The geopolitical
crisis in Eastern Europe continues as the Russian invasion continues for the
sixth consecutive day. Nobody can even anticipate the end of this war. The West
is devastating the Russian economy with financial, trade and economic
sanctions. But such sanctions do not only hold a threat for Russia, but also for
the global economy.
The freezing
of more than 60% of Russia’s central bank assets was largely unexpected and
very painful for the Russian top decision makers. But this move may push the
Russian government to default on the Russian corporate debt that is estimated to
be at $478.2 billion at the beginning of 2022. This may seem to be appropriate
collateral damage for the United States, but for some European countries or
large financial institutions, it may be critical to provoke a chain of
defaults. To cushion such a possible threat the European Central Bank (ECB) must
maintain interest rates close to zero and urgently raise its bond buying
programs. This may result in soaring inflation and such measures may resemble the action of pouring gasoline into fire. The economic
consequences may be very painful.
But all
this is far from happening at the moment. American investors are seen to be
full of optimism, taking advantage of the situation as expectations of
aggressive interest rate hikes by the Federal Reserve (Fed) during its meeting
in the middle of March are fading. Thus, fundamentally long positions in the
U.S. stock market may be justified. The S&P 500 broad market index futures
were down by 2.0% on Monday early trading but recovered by ending the day in
positive territory.
Military
actions in Ukraine are likely to continue this week. But there is a
conservative assumption that American investors have just stepped over these
geopolitical risks and are looking towards the testimony in congress by Fed chairman
Jerome Powell on Wednesday. Mr. Powell
is expected to tame current hawkish rhetoric by the Fed.
The technical
picture confirms such expectations. We may confirm that the S&P 500 index
chart formed an upside pattern with a target at 4550-4600 points. However, to
attend this rally we need to wait for the index to move down to 4240-4280
points. The price was there on Monday and may not provide another opportunity
to open long positions.
Crude
prices have met targets of the “$100
per barrel” scenario and reached $101.50-102.50 per barrel for the Brent crude
benchmark last week. The geopolitical crisis in Eastern Europe and sanctions on
Russia would further support high crude prices. The U.S. has announced new
interventions in the oil market. But prices will hardly go down significantly
since the geopolitical risks are already in place. However, the restoration of
the nuclear deal between U.S. and Iran may lower crude prices as 1.0-1.3
barrels of crude per day may return to the market.
Gold prices continue
to move above $1900 per troy ounce thanks to the geopolitical risks. However,
the period of weak gold prices has started, and may last until the middle of April.

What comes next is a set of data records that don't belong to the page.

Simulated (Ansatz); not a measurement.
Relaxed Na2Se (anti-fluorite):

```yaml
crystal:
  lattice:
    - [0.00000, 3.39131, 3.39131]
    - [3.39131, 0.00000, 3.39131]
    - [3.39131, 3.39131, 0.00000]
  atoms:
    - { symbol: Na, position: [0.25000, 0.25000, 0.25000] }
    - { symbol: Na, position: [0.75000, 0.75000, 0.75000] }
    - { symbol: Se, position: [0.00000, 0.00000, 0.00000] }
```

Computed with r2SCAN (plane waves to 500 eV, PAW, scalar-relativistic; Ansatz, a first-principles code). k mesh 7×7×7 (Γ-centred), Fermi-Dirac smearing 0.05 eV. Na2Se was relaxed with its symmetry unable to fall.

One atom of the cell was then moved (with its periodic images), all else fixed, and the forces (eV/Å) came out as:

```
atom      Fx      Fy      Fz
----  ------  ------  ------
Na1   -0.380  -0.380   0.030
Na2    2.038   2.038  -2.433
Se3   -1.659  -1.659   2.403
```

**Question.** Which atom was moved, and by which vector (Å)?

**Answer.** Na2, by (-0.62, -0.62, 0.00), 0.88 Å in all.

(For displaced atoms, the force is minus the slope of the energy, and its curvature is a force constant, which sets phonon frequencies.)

Gold prices have a significant potential to move down to test $1840 per ounce,
and in case of a breakthrough to dive deeper to $1650-1750 per ounce. So,
closing of long position may be justified, as well as a readiness to go short .
Geopolitical fears on
the FX market led to the appreciation of the U.S. Dollar. EURUSD hit the lowest
support level of the week at 1.11300 and bounced back to 1.12200. The Greenback
is strengthening. But due to a lot of uncertainties, opening any positions
would have a significant risk behind it.
GBPUSD is on the
downside track with the lowest support level is at 1.33000. High volatility
does not provide any good entry point for the short position at the moment.